LS: So how would you argue with Jewish groups, like Jews for Palestine, who take the side of those wishing to destroy Israel and the Jews?

MP: These people subscribe to left-wing thinking, and want to fit in with the surrounding society which is very hostile to Israel. But there’s something deeper going on, something about their desire to expunge from themselves a particular part of themselves which is associated with a Judaism that they despise, for all kinds of reasons. What can you do with these people? You cannot argue with them. They are beyond reason. What the Jewish world should do and has never done is to attack them on their own ground – to show them up. To make them understand that far from opposing racism, genocide, ethnic cleansing, oppression, and tyranny, they are actually standing for these things. We should be hanging these facts around their necks. Unfortunately, the Jewish world never does that. Instead the Jewish world says ‘why are you being so horrible to us? We are victims.’ Well, that’s hopeless because it’s basically playing defence. Once you play defence against such enemies, you’ve lost the argument – you’re saying you’re merely seeking to engage with them on the grounds that they’ve defined. We shouldn’t be waiting for them to say these terrible things. We should be, as a Jewish community, as decent people all over the world who support Israel, support the Jewish people, support truth and justice, we should all be going into the verbal attack, because these people have an Achilles heel. They take these terrible views because in their minds this defines them as moral, decent, progressive people. It’s very important for them to think that. And this is why one of the reasons they’re so desperate to shut down any alternative argument is because any alternative argument will destroy their identity as moral and decent people. That’s one of the reasons why they deny the atrocities of October 7. They cannot possibly accept that the people whom they’ve supported all these years are actually psychopathic barbarians who did these despicable things. They have to deny these terrible things happened, or that if they did happen – it was somehow Israel’s fault. But if they were to accept, for a moment, that the people they’ve been supporting are evil, then what does it say about them? They can’t have that. They’re terrified of that – and that’s their Achilles heel.

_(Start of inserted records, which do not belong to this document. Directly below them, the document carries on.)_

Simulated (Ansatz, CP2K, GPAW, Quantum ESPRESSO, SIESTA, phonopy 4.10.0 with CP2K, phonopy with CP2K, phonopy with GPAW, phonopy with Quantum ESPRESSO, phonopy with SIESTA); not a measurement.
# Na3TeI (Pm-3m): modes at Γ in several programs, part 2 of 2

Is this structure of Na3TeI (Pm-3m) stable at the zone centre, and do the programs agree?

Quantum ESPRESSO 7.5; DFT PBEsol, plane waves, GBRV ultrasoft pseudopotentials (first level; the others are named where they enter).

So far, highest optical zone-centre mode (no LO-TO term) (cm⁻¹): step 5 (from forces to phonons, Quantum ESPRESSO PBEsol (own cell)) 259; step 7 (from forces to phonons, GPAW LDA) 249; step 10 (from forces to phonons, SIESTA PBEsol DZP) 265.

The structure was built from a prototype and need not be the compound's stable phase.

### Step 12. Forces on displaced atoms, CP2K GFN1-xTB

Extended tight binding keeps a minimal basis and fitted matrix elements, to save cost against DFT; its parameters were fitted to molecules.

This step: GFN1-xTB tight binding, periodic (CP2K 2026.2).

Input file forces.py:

LS: Finally, how do you see the future of the state of Israel? Is there a glimmer of hope – because after our discussions, things don’t seem particularly hopeful.

MP: On the contrary, I think this is very much a diaspora view. In Israel, we have a completely different view. We’re going to win this. We’re going to survive. Israel is going to survive and thrive. Israel is going to become the greatest power in the region. Israel has a fantastic future. The Jewish people in Israel have a fantastic future ahead of them. I’m not being unrealistic – because difficulties lie ahead, to put it mildly, many more horrors may await. But ultimately Israel will survive – for one reason – it has no alternative but to survive. But more than that, it believes in itself. It believes in itself as the expression of the Jewish people and as the fulfilment of Jewish history. We are living Jewish history here in Israel. It’s unfolding before our eyes. We are at the very centre of it. We cannot possibly do anything other than win this, because that’s what the Jewish people does. It survives. And in Israel, there’s absolute certainty that this will happen. I don’t think this is the case in the diaspora which is in a very difficult situation – not just in South Africa, but in Britain, in America, and certainly Europe. I think the safety of the diaspora very much depends on whether the western civilised world actually wants to stop itself from falling off the cultural cliff.

Israel will survive despite everything else going on in the world, because it has to – and because it wants to. If the West comes to that same conclusion then it will rescue itself and rescue its Jews.